Most investors are optimistic about CarMax, Inc's (KMX 0.83%) future because of its historic growth rates. Consider that over the last decade, ending fiscal year 2015, CarMax has grown its revenues and earnings per share by annual averages of 10.5% and 19.5%, respectively. Those are impressive numbers for any decade, especially when it includes a severe financial crisis that sent sales of vehicles plunging.

Most investors also understand that CarMax's footprint only reaches 63% of the American population, and that the company plans to open as many as 48 stores by the end of fiscal year 2018 -- which is almost 32% growth from the end of fiscal year 2015.

It's clear the growth story is compelling -- but here are three overlooked reasons investors should love CarMax even more.

Network effect
When glancing over CarMax's business model from the 10,000-foot perspective, you wouldn't expect to find a network effect. After all, a network effect is typically seen with companies like LinkedIn or Facebook, which are more valuable to users as the total number of users increases.

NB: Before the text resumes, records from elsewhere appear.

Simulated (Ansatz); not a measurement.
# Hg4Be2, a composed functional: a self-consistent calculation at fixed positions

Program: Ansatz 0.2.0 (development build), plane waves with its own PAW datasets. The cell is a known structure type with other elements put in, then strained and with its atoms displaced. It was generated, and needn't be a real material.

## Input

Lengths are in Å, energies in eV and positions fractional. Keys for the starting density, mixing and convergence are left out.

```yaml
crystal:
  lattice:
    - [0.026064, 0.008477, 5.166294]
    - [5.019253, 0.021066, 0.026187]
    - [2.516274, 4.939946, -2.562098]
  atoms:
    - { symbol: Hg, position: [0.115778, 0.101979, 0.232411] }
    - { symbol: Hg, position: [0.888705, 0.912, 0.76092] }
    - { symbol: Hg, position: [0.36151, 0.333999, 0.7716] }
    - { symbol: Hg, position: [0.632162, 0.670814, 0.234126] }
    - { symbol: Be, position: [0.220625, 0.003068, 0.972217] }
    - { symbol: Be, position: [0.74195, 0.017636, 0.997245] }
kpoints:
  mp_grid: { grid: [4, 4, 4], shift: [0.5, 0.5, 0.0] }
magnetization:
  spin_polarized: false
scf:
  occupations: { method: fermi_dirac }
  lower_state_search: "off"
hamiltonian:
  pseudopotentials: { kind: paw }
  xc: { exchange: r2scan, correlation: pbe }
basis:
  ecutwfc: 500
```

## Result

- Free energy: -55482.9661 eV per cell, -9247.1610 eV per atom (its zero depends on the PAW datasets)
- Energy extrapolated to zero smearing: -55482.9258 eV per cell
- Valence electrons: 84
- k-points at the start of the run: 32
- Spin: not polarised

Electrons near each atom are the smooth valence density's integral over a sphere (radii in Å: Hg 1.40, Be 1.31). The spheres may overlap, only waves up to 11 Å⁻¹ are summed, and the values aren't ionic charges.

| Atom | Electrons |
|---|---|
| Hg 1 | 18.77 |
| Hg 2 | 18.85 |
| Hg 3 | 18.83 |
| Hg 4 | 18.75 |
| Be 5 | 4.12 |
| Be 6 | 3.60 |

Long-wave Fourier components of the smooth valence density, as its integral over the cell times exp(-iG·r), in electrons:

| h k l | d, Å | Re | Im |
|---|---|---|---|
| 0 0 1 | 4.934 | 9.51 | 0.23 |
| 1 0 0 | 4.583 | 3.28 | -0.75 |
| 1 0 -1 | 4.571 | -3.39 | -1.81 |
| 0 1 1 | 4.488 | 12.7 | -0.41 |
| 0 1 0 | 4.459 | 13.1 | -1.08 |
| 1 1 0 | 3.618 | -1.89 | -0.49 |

While that's definitely a good example of a network effect, CarMax experiences a similar benefit. As CarMax continues to grow its number of stores significantly each year, its total number of vehicles in inventory will increase. CarMax's inventory of 60,000 used vehicles nationwide doesn't create a network effect on its own. However, CarMax's move to connect its nationwide inventory to its website, which enables customers to transfer nearly any used vehicle to a local store for purchase, certainly makes every new dealership that much more valuable in the grand scheme.

As CarMax grows its store count between 13 and 16 new stores annually over the next couple of years in cities such as Minneapolis and Boston, incremental sales as far away as Los Angeles could be generated -- and that's an effect investors should love.

Beyond its network effect, there's another hidden reason to be optimistic about CarMax's future growth.

CarMax Auto Finance
At the end of fiscal year 2015, sales of CarMax retail used vehicles generated 57% of gross profit dollars. For that reason, it makes sense that most investors overlooked the 13% generated by finance. However, there could be a good amount of upside in this business segment for CarMax and its investors.

Obviously, as CarMax continues to improve its comparable-store sales and overall total units sold, CAF stands to benefit -- just as it has already, as you can see below.


Chart source: CarMax, European Investor Presentation.

Where's the upside, you ask?

Consider that at the end of fiscal year 2015, CAF financed just over 40% of its retail vehicle unit sales. That doesn't mean CarMax wants to increase that significantly -- there are some consumers the used-vehicle retailer doesn't want to finance, as their loans would be riskier. However, there should definitely be some room to grow the percentage of loans it finances out of total retail units sold, and that would send CAF income higher faster than it has in the past.

Already, as of the first fiscal quarter of 2016, CAF has increased its managed receivables to $8.5 billion from $7.9 billion as posted in the above graph at the end of fiscal 2015.

Ultimately, investors are familiar with the major aspects of CarMax's growth story, but there are definitely some overlooked elements that could make owning CarMax even more lucrative as its story continues to develop long-term.